Wednesday, June 12, 2013

21st Century Reader's Anxiety and the Word of God

Image via www.sxc.hu; andrekew
In the Age of Information, there’s a hazard that goes unnoticed in our desire to learn and grow as human beings: the implicit demand for new knowledge or information.  We read with great impatience these days, demanding a writer tell us something within the first hundred words of a book or article that we don’t already know.  Have we overestimated our skill as readers?  Are we so adept at acquiring and integrating new knowledge into action that we only need to read about an important subject one time? 

This morning I read an article about Scripture and within the first paragraph I said to myself, “I know where this is going.”  I felt reader’s anxiety in the second, third, and fourth paragraphs.  Let the scanning begin.  Am I wasting my time reading something I already know?  Shouldn’t I reading groundbreaking writers who help me forge new territory in my life and thought? 

When I finished reading the article, my impressions were unchanged from the beginning.  No new information, no fresh insights.  But then a troubling question emerged in my heart:  has this word about Scripture been integrated with my habits?  Has the word become flesh?  Then I had to face my own reader’s hubris: just because I anticipate a writer’s narrative or argument doesn’t mean that I’ve acquired the wisdom being shared.  

In truth, wisdom requires repetition.  Wisdom cautions against forgetfulness.  Throughout the Old Testament, the origin of Israel’s sin is commonly her forgetfulness of God’s faithfulness.  The Exodus story is repeatedly mentioned in the Old Testament.  Israel knew the plot of the Exodus story, but she failed to embrace the Exodus story and the God who delivered her from Egypt.  She knew the Ten Words (Commandments) of God, but failed to integrate the wisdom of Torah throughout her history.  

Sin begins from forgetfulness and the seeds of forgetfulness are sown in the moment we hear a familiar story and say in our pride, “I know where this is going.”  We may know the plot of a story, but surely we have not exhausted the depths of meaning within any given scriptural story.  

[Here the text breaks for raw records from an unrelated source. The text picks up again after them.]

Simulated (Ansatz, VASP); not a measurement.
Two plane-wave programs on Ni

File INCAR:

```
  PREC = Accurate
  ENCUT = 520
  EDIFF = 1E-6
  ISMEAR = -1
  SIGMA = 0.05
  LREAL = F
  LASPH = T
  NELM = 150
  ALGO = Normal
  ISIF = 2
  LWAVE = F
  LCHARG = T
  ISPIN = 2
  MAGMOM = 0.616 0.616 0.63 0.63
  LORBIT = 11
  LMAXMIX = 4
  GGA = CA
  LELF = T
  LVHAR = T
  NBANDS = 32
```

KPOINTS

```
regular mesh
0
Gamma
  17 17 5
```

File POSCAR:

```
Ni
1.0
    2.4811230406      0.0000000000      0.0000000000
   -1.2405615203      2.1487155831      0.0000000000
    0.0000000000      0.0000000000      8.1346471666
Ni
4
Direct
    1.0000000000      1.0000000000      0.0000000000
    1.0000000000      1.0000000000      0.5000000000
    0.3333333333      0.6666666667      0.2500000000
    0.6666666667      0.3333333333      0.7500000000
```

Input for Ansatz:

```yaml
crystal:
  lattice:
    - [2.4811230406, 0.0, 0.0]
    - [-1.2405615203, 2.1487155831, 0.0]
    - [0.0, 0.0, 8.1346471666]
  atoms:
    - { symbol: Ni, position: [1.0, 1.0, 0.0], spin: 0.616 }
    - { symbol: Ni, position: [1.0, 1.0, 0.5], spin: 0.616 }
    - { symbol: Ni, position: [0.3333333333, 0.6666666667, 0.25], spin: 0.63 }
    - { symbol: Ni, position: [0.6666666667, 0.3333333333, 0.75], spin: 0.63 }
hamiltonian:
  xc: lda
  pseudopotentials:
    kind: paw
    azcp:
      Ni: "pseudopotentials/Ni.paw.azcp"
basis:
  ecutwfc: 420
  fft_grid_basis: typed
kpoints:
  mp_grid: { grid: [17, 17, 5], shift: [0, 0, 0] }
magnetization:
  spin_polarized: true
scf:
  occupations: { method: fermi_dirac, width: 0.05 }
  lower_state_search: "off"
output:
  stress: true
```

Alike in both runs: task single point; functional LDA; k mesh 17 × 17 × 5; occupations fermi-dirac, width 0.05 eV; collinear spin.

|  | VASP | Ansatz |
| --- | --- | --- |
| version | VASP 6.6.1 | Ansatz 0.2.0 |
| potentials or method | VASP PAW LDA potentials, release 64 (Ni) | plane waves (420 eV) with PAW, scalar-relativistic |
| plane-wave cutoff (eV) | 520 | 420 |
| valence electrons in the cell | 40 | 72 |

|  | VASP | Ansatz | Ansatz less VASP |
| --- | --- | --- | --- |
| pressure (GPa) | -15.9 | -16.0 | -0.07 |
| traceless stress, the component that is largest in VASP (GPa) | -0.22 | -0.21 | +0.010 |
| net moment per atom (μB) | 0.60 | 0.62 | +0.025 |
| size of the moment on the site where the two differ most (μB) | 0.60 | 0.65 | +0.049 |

Christians should have a different kind of reader’s anxiety:  the longing to integrate the truths of Scripture within the habits of our hearts and minds.  A better interior discipline for Scripture reading might be to say, “I know the story, but I don’t know where it’s going.”  

In that sense, when we turn to Scripture, our prayer would change:  “tell me a story I already know.”   For our communion with Christ is sustained through hearing stories that we already know, practicing the discipline of remembering.  Yet remembering is never a boring, static discipline, for the Word of God is always “living and active” (Hebrews 4.10).  The Word of God is always speaking new things from the same, familiar stories we have heard over many years.  

Every so often, a member of Rabbi Abraham Heschel’s congregation would question the wisdom of rehearsing the same liturgy every Sunday.  Heschel responded to that frustration with a question:  have you become the liturgy?  

When we tire of familiar stories, maybe we should ask a similar question:  have you become the word?